Rakuten Advertising is introducing a new affiliate marketing program as more brands are leaning on performance-based marketing amid the demise of the third-party cookie.
The new offering, called Accelerate, is focused on advertisers who would like to growth their base of publishers. Accelerate assumes the financial risk of testing new publishers by guaranteeing advertisers only pay for performance via a fixed percentage of revenue, while Rakuten takes on the risk of initial costs.
The new solution uses Rakuten’s first-party data, historic affiliate campaign and benchmarking data, and online shopping data. An artificial intelligence matchmaker can identify new partners from Rakuten’s publisher network and pair them with advertisers who may not have considered them. Campaigns also have a dedicated analyst and account team who can also recommend new publishers, paid placement opportunities, or customize campaigns.
The new product comes at a time when more publishers are leaning into commerce. Affiliate marketing used to focus on the lower funnel of the customer journey, but now more upper funnel sites are making their pages shoppable. While diversifying their publishers could help advertisers in the long run, some may be hesitant to take a risk on a new partner.
“Diversification can ultimately reduce their risk of over reliance on any individual publisher, which can limit performance from the channel,” Audrey Schomer, senior analyst at eMarketer, said via email. “Advertisers may also find that underutilized partners drive strong performance for them.”
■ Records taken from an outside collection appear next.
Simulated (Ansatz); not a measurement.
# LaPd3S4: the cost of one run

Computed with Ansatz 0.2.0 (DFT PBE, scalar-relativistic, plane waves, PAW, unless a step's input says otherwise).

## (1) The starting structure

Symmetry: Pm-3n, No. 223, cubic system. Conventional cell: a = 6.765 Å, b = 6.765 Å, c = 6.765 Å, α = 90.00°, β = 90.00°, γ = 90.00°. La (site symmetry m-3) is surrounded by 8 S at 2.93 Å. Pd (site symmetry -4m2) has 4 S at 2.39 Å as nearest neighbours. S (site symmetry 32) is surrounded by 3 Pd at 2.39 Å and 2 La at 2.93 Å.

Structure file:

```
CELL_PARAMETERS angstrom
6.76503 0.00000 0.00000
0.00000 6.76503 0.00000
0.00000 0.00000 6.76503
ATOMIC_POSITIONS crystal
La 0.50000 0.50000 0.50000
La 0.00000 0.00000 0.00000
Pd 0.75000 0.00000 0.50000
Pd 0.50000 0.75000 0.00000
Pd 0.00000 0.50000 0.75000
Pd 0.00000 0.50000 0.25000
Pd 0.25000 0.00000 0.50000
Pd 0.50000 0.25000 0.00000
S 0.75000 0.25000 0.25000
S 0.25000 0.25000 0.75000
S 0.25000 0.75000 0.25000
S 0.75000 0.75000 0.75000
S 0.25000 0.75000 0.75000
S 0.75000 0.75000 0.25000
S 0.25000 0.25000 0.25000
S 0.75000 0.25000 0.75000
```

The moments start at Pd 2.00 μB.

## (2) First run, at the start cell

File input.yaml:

Social media platforms have also taken note of the power of affiliate marketing and bulked up their offerings to attract creators. Amazon has long had its associates program, and apps such as LikeToKnowIt run on influencer affiliate links. Pinterest lets creators tag brand products in their posts, and Instagram recently started testing affiliate shops for creators. Instagram is also testing a new inbox feature that prioritizes messages about possible sponsored content deals.
But Rakuten’s Accelerate isn’t the first “pay for performance model.” In 2020, Publicis launched The Pact Power by Epsilon, which was aimed at small-to-medium sized digital marketers as a “pay for performance” model, with a money-back guarantee if certain targets weren’t met. “But Epsilon’s and Rakuten’s are the only two I’m aware of that put the publisher costs or cost of media at risk,” said Jay Pattisall, principal analyst at Forrester who covers marketing partnerships and agencies.
Accelerate will also use Rakuten’s new dynamic commissioning rules, which help align advertisers and publishers on goals. The rules, introduced in 2019, allow publishers’ effectiveness to be tracked on 42 different variables, including last-click, margins, and commission rates.
“This allows us to better attribute the publisher’s role in the user journey,” said Anthony Capano, managing director for North America at Rakuten Advertising. “Even if you’re a publisher who isn’t optimized for last-click, you can still be part of the network.”
Rakuten has a network of 150,000 publishers globally.